It is desirable particularly as the sector heads for a downturn. Specialties, or what Dow sometimes likes to call "market-facing businesses," provide a haven from cyclicality, although not necessarily margin pressure.
The businesses that Dow is buying into, and the water treatment market that is the main attraction for Ashland, bring with them the prospects of steady growth and safer margins.
Specialty assets, though, do not come cheap, with the multiple that Dow is prepared to pay for Rohm and Haas being 11.1 times the enterprise value (EV) to earnings before interest, tax, depreciation and amortization (EBITDA), according to global investment bank Credit Suisse. Ashland's bid for Hercules is valued at 8.4 times on the same basis.
The attraction of specialty assets is clear. Upstream, the sector is heading for a supply-driven downturn, but the tough times have come early as oil prices have nudged past $145/bbl and close to 50% above prices at the turn of the year.
Producers have been squeezed hard by rapidly rising feedstock and energy costs. The battle has been joined to push price increases down the chain to compensate.

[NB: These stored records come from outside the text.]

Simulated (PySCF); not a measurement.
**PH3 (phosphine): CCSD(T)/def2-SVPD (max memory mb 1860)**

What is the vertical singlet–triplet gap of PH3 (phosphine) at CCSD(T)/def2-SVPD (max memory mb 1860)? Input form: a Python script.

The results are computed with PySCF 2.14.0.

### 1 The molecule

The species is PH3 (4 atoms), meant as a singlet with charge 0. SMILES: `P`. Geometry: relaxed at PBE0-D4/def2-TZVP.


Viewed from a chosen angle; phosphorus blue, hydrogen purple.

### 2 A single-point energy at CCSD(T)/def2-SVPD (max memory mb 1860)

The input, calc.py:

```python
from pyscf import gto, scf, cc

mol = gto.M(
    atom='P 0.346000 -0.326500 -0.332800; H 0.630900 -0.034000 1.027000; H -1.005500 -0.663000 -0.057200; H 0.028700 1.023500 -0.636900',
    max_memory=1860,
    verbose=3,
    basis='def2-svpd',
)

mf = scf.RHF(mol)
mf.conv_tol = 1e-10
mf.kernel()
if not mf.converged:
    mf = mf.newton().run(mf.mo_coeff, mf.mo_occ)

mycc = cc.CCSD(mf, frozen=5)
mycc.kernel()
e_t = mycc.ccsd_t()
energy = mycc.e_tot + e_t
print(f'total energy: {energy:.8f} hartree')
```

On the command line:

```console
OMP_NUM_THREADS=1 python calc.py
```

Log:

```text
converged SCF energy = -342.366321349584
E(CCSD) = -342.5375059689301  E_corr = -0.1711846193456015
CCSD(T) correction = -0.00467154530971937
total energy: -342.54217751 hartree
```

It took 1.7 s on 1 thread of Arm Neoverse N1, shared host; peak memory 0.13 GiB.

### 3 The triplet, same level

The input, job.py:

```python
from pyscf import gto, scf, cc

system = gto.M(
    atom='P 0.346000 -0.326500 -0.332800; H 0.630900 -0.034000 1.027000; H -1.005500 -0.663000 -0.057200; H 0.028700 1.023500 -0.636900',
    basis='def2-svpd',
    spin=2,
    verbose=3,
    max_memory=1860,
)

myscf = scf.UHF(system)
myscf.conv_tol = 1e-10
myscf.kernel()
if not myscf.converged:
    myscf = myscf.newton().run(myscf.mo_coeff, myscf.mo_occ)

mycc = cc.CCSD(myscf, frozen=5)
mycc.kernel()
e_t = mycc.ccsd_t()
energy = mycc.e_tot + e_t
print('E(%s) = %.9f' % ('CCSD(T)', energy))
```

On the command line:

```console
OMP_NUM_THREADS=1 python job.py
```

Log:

Specialty chemical makers have not been immune to rising costs and the need to pass on costs to retain margins. Evonik Industries says it will apply a surcharge on its specialty polymers and monomers from August 1 to cover the rapid increase in feedstock, energy and transportation costs.
But these things are relative. And, as Credit Suisse has pointed out, the appetite for downstream assets is different in different parts of the world. The bank suggests that the Dow and Ashland deals represent a regional, rather than a global, trend - or at least one that might not affect Europe in a significant way.
European chemical companies are more focused on share buybacks and digesting recent deals than medium-sized to large specialties acquisitions. Dutch chemical firms like DSM and AkzoNobel have significant buyback programs in place, following wide-ranging portfolio reshaping.
Chemical companies may never say never, but a reality check suggests that the Europe-based firms might be more likely to be happier with small bolt-on deals in specific market segments, rather than portfolio reshaping in a more drastic way.
Two announced deals in as many days reflects the industry landscape in the US as much as anything else. And it comes as no surprise, given currency movements, that deals appear to be region-specific, Credit Suisse suggests.
The two deals have prompted a review of sector firms and the suggestion from US bank Citigroup that even the mighty US chemical giant DuPont may be vulnerable to break-up. Mighty the company is not from a shareholder perspective, with the shares having been essentially flat between 1998 and 2007, the bank suggests.
Just how do DuPont shareholders feel seeing Rohm and Haas holders being offered a 74% premium? It calculates a break-up value for DuPont of around $60/share - around one-third higher than last week's prices.
But, do broken-up companies, or those that attempt to push further away from commodities into specialties, work? If the European experience is anything to go by, the answer has to be no. Where did the specialty assets of the once-mighty German company Hoechst go to? Think of the way value was ultimately destroyed by the breakup of UK specialty group ICI. DSM is still trying to find its way following the divestment of petrochemicals. Germany's Evonik Industries has followed a similar path, but successfully divested a number of upstream businesses to focus on specialties.
Europe's specialty chemicals sector companies are currently under-performing against their peers in the US. Some of this is currency-related, but Credit Suisse notes that they are perceived as lower-quality assets.
Europe has probably experienced its great wave of specialties merger and acquisition activity. The time now is largely for bedding in recent buys or making forays into more attractive markets, such as those in the East and in Latin America.